Take a cocktail shaker. Throw in a cup of Robocop
, add a splash of I, Robot
, a generous squeeze of ET
and a dash of AI: Artificial Intelligence
, and shake it well. Pour that cocktail into a highball, and what you get is a familiar taste with a strange after-taste. And we doubt that you can get drunk on it.
Chappie is set in a dystopian future in Johannesburg where the police force has "recruited" Tetravaal's armour-plated robots to successfully bring down the high crime rate. Deon Wilson (Dev Patel), the inventor of the Scout robots, is the blue-eyed boy of Tetravaal CEO Michelle Bradley (Sigourney Weaver), a fact deeply resented by rival inventor Vincent Moore (Hugh Jackman). Deon's obsession with artificial intelligence results in a eureka moment after years of work, and he secretly steals a Scout robot for testing his programme. In a sudden twist, Deon and the robot are kidnapped by a trio of criminals - Ninja and Yolandi (Ninja and Yolandi Visser), and Yankie (Jose Pablo Cantillo), who force Deon to activate the robot so that they can use him in a heist.

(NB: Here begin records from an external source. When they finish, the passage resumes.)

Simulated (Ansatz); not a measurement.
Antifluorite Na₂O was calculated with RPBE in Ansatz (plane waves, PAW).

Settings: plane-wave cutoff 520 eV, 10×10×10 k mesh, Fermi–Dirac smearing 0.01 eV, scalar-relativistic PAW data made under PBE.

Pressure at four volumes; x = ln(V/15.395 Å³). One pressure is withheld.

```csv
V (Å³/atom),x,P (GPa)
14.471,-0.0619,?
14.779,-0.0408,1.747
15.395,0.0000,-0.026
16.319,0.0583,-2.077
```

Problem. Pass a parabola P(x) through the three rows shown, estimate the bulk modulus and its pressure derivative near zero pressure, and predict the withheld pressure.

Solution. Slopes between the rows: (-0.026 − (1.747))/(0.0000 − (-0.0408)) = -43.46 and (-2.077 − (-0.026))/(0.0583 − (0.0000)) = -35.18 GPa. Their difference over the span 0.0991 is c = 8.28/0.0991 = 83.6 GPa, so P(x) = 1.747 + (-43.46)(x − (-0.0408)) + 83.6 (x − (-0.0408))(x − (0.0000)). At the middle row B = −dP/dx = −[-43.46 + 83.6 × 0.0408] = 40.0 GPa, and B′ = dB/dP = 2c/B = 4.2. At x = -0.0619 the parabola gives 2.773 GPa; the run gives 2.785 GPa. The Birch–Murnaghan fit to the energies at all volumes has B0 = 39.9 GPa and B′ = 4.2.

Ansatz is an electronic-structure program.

The robot is activated and displays a child's consciousness; he is christened Chappie by Yolandi. The criminals proceed to manipulate Chappie's orientation with the world in order to prepare him for the heist but this is complicated by the teachings of his 'maker', Deon, and what results is one confused robot. However, Chappie is clear about one thing - his human consciousness retains the strong desire to live. What follows is the robot's violent, often funny but mostly emotional interaction with the human world.
Sharlto Copley plays the titular protagonist, and does an admirable job as the robot with artificial intelligence who is capable of emotions as wide ranging as timidity, sheepishness, despair and doubt, but the writing fails to establish a convincing emotional arc. Sadly, the character of Chappie is one of the biggest weaknesses of the film. In an attempt to make it mimic a child's voice and tone, the makers have Chappie sound plain old weird. Ninja helpfully describes him as a "retarded robot" at one point, and politically correct viewers will struggle not to laugh at this description.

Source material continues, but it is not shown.